Ripper Street: a chat with Matthew Macfadyen

A new interview with Matthew has been shared on the Bullz-Eye Blog

BE: I’ve asked some this people and been told, “I hate to say that I’ve made it even now, because I don’t want to jinx myself,” but was there a moment when you realized definitively, “Well, I’ve done it: I’m a full-time actor”?

MM: No, there was never any kind of “eureka!” moment. When I left drama school, I did three world tours with the theater, so I was just sort of…doing it. It’s lovely, and I love it. I don’t know what else I’d do. I mean, I really don’t know what else I’d do! [Laughs.] I don’t have any other strings for my bow! Thankfully, I’m doing okay…

BE: How was it for you to transition from theater into television, as far as the projects that weren’t literary adaptations?

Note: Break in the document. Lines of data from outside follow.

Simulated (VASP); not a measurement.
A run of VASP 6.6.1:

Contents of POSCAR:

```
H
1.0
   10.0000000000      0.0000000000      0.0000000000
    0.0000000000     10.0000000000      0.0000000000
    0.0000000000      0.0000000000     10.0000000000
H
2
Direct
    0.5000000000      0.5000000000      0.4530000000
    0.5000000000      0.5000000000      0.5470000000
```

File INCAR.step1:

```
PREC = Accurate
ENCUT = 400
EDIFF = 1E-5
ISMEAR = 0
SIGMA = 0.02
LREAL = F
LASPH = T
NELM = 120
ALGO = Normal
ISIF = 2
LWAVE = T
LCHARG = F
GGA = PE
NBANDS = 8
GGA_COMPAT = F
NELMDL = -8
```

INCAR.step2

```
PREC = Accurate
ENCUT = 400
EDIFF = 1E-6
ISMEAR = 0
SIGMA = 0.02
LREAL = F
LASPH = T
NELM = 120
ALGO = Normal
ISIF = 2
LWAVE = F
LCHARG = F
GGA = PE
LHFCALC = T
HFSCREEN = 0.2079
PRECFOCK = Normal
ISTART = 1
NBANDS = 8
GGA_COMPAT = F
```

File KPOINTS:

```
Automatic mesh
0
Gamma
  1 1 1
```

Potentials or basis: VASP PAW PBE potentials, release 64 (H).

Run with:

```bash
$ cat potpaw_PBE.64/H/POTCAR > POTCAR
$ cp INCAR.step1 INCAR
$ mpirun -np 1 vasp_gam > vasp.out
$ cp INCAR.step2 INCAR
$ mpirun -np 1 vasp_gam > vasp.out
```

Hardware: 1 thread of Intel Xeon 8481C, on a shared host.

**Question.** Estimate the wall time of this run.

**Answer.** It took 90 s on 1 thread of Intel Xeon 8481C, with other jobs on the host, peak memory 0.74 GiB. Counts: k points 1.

MM: Oh, it was fine. Yeah, the first TV I did, I didn’t know what was going on, because we didn’t really have much TV training at drama school, really. So everybody…I mean, now it’s changed and they do, but you sort of learned on the job. My first job, actually, was a “Wuthering Heights” adaptation for BBC, and I sort of had to come through a gate. My first-ever scene, I had to come through this gate and sort of walk up, grunt at somebody, and…that was it. And they said, “Check the gate!” But, you know, what they meant was when they check the film in the camera. But for weeks and weeks I couldn’t pluck up the courage what on earth they meant, because I thought they meant the actual wooden gate! [Laughs.] So, yeah, that was terrible. But then you sort of get used to it.